Tax Deducted at Source (TDS) is a mechanism by which the payer deducts a fixed percentage of tax from the payment made to the recipient and deposits it with the Income Tax Department. It is a withholding tax that applies to salaries (Section 192), interest income (Section 194A), rent above ₹2.4 lakh per year (Section 194I), professional fees above ₹30,000 per year (Section 194J), e-commerce payments (Section 194O), and property purchases above ₹50 lakh (Section 194-IA).
The deductor must deposit TDS by the 7th of the following month (30th April for March deductions) and file quarterly TDS returns (Form 24Q for salary, 26Q for other than salary). If you are a recipient, TDS certificates are issued — Form 16 for salary (by June 15) and Form 16A for other payments (within 15 days of the due date for filing the quarterly return). These certificates show the amount of TDS deducted and deposited on your behalf.
To verify all TDS credited to your account, download Form 26AS and the Annual Information Statement (AIS) from the Income Tax portal (incometax.gov.in). Form 26AS consolidates all TDS, advance tax, and self-assessment tax paid in your name. If a deductor has not deposited TDS or has filed incorrectly, the credit will not appear in your 26AS — contact the deductor immediately as this can delay your refund processing.

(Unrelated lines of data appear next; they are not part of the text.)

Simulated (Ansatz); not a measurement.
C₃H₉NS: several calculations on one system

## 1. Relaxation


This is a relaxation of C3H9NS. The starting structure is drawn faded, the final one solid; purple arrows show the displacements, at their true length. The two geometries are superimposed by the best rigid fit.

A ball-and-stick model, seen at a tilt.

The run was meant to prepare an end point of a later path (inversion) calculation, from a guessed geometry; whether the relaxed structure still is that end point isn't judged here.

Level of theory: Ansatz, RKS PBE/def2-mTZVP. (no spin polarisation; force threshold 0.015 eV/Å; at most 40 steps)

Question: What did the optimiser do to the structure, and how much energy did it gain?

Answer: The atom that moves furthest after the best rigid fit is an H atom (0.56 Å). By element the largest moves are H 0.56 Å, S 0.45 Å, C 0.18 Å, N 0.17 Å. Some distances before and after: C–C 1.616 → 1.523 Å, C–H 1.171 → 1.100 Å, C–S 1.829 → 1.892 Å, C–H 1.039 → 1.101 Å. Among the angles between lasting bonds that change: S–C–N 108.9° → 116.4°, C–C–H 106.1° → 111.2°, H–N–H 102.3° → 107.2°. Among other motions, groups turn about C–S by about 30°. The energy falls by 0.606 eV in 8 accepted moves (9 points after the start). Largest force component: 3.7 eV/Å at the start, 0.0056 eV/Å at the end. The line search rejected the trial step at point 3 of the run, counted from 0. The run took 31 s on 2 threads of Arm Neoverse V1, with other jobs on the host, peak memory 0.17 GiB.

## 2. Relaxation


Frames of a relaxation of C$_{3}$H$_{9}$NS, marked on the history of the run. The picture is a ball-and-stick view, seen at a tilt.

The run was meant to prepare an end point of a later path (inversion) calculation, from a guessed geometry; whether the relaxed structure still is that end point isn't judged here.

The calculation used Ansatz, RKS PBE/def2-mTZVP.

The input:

When filing your ITR, claim TDS credit by entering TDS details from Form 16/16A in the appropriate schedule. The tax department matches this with their records. If the credit matches, your refund (if any) is processed typically within 20-45 days of e-verification. Always file ITR even if your entire tax has been deducted via TDS — this is required by law if your gross income exceeds the basic exemption limit, and it allows you to claim refunds and carry forward losses.